In an uninhibited way Russian composers took aspects of Western avant-garde music, if sometimes only the surface gestures, and grafted them on to native roots that had developed from composers as opposed to that kind of modernist thinking as, say, Shostakovich. The results often possessed flair. The Russians at least gave the impression of keeping their feet on the ground while wishing to communicate on all fronts.

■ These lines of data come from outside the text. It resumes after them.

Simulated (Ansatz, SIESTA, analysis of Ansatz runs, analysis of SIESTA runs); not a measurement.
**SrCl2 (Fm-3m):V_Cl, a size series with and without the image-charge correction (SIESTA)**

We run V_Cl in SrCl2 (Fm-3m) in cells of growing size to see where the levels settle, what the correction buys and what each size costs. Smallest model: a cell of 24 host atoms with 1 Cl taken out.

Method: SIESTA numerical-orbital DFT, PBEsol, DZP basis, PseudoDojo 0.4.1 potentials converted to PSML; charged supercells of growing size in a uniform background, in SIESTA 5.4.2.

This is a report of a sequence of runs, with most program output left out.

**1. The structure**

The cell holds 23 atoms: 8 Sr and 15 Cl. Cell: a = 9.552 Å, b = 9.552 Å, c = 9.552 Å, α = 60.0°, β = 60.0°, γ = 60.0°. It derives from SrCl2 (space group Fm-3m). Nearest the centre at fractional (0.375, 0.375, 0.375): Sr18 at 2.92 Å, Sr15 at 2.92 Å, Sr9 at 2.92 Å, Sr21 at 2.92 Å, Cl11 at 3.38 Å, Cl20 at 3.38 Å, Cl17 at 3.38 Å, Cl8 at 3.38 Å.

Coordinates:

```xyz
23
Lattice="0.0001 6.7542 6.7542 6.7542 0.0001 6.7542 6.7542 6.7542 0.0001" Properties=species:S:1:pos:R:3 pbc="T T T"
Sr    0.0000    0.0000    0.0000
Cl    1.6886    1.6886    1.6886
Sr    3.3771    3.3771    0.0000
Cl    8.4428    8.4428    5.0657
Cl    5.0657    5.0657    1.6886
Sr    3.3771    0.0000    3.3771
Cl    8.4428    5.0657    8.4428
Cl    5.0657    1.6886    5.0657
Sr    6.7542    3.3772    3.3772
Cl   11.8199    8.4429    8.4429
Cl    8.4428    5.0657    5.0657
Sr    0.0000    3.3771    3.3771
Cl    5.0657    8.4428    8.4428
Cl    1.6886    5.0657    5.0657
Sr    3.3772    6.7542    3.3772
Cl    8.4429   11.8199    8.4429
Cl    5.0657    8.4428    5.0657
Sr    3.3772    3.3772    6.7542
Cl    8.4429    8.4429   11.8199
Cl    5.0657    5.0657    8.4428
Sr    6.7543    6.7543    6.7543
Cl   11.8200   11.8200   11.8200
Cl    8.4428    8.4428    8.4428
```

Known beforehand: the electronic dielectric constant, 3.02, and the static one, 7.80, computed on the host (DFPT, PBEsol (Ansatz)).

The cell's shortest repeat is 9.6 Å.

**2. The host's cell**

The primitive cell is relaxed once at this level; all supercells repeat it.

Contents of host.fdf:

As much could certainly be said of Vyacheslav Artyomov whose rather grandiose symphony The Morning Star Arises was given its world premiere at the Barbican Centre, London, on Sunday by Rostropovich and the London Symphony Orchestra. Artyomov belongs to that generation of Russian composers that is familiar through the work of Gubaidulina, Denisov and Schnittke, but is himself largely unknown here. Something of the flavour of his music is suggested by his avowed interest in Prokofiev, Messiaen, Varese and the Polish avant-garde, as well as 19th-century composers like Chopin and Wagner. He is a romantic modernist, concerned with religious themes.

The new symphony, for instance, fourth of a tetralogy that has occupied Artyomov for 15 years, is based on a quotation from the New Testament and, in the composer's own words, describes 'the moments before we meet our maker'. The trouble is that the symphony's apocalyptic gestures, which relate to Scriabin and Messiaen, are scattered around without that sense of logic or sequencing that animates the models.

The symphony's chain of events sounds improvisatory, and much of the material lacks individuality. Only a motor- rhythmic development in the middle of the second movement made a greater claim on the listener, along with some of the celestial textures of the final pages. Under the circumstances, the work's processes sounded a little casual, even sometimes haphazard, while colours, especially those of the percussion department, were not always applied with discrimination. Despite these reservations, however, the idea of commissioning the work for Rostropovich and the LSO by a Russian business firm was an excellent one. One wishes an English firm might do as much for a native composer.

Earlier we heard music by Beethoven, and after a slightly stilted performance of the overture Coriolanus, in which Rostropovich constantly reined back music that needed to explode with greatest force, there was a much freer account of the Third Piano Concerto. Indeed Radu Lupu released the storm of Beethoven's inspiration with splendid trenchancy. Here was the ideal combination of intellectual control and fullness of emotion, and when the final Presto leapt from the slips like a greyhound, it was exhilarating.